BEFORE YOU START: Please note that although I currently volunteer for both the Stroke Association and Age UK, the views expressed in this blog are strictly my own. I am not a spokesperson for either (or, indeed, for any) organisation. I am based in the UK and the blog therefore has a UK bias - I've tried to use the Glossary to explain any terms which might be ambiguous, but if you think there is anything I've missed, please message me. Lastly, you'll find typos here, although I do my best to correct them. There are reasons for this, which you'll discover as you read.

Saturday, 26 May 2018


I must admit that a while ago (it was probably pre-Brexit-referendum) I was looking for facts about the European Parliament. I know that for this body, the UK votes proportionally, but only really based on a "list" system.

I think with this system, the devil is in the detail. Imagine if the proportion of votes cast elected 5 of your delegates - you'd be pretty upset if you were Delegate #6 on the list. So I think how you build your list in the first place is pretty crucial. Historically, the largest parties are no good, because their list is passed down from their party hierarchy. So, basically, if you're a safe pair of hands, well-in with the leader, then you're going to be seen far more favourably than a rabble-rouser.

I thought the Greens might be different (another reason to vote for them). So I posed the question via an email. This was to their central greenparty.org.uk email address, so presumamly went to someone at head office. I waited, and eventually got a response. "It varies by region", they said, and helpfully gave me a contact email for the south-west region. So I tried again, but this time didn't get a response. Strange, I was even in the Party at the time, so if that's how important your supporters are....

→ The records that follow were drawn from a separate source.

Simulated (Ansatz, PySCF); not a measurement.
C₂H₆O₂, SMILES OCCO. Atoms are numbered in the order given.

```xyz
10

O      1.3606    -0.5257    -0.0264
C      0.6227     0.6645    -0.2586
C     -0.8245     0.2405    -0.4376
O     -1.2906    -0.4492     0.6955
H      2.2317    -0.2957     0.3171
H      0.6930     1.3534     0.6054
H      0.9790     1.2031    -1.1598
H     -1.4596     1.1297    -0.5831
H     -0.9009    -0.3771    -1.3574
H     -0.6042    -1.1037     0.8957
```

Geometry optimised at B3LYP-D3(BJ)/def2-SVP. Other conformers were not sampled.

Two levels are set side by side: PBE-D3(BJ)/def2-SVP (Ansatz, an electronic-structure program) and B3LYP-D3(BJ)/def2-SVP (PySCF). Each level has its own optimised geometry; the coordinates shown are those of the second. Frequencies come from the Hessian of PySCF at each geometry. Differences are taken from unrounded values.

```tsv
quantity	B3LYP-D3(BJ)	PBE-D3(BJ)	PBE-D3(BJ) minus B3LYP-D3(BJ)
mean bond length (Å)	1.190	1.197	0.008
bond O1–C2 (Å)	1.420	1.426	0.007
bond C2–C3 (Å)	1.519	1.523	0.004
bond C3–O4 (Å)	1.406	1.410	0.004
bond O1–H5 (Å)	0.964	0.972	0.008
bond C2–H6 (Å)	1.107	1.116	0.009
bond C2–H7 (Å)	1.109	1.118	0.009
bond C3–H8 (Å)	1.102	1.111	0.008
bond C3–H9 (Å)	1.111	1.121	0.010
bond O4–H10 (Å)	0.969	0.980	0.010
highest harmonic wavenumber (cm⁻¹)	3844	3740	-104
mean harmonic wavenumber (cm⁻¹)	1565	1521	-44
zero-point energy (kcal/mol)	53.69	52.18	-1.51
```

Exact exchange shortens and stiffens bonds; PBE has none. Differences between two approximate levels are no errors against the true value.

Anyway, I let it go. What else could I do?

Then, again, a month or so ago, I found the local branch of my Green Party on Facebook. Last week, somebody posted one of these "party political broadcasts" to the group. It was a poster which reflected how Green activists had been involved in thwarting fracking - I think members were supposed to nod approval, and carry on. For me, though, the issue is interesting because the government have obviously given their permission to go ahead, and yet local people (I assume it's local people) have tried to use direct action to stop them. So for me, it raises the bigger question of when we'd find it permissible for local protesters to defy the government. So I asked that question. Several days later, I'd had just one response to the question, despite it being seen by around 20 people. That disappointed me. I might have offended people in the way I asked the question, although I tried not to. You can judge for yourselves, by reading some of my posts, whether you think this might be the case. Or (worse), people didn't think we should be asking questions. But I think that's perfectly acceptable - how else does a child learn? Or (worse still) maybe none of the viewers knew an answer? A lot of people interested in politics behave like sheep, I think, but I'd always thought the Greens to be more thoughtful than that. Perhaps we just naturally think of "our" party as better than the others, but that's just perception? Maybe everyone who read the post just agreed with the respondent? Possibly, but there were no visible signs of that. I'll have never met any of these people, as I'm not able to get a bus at night, so maybe they don't want to engage with a stranger? But I'm happy to, and I'm the guy who doesn't communicate as well as I used to, I'm the guy who had the stroke.

It's already been 18 months since I paid any subscription to the Green Party, I guess I need to consider my links severed.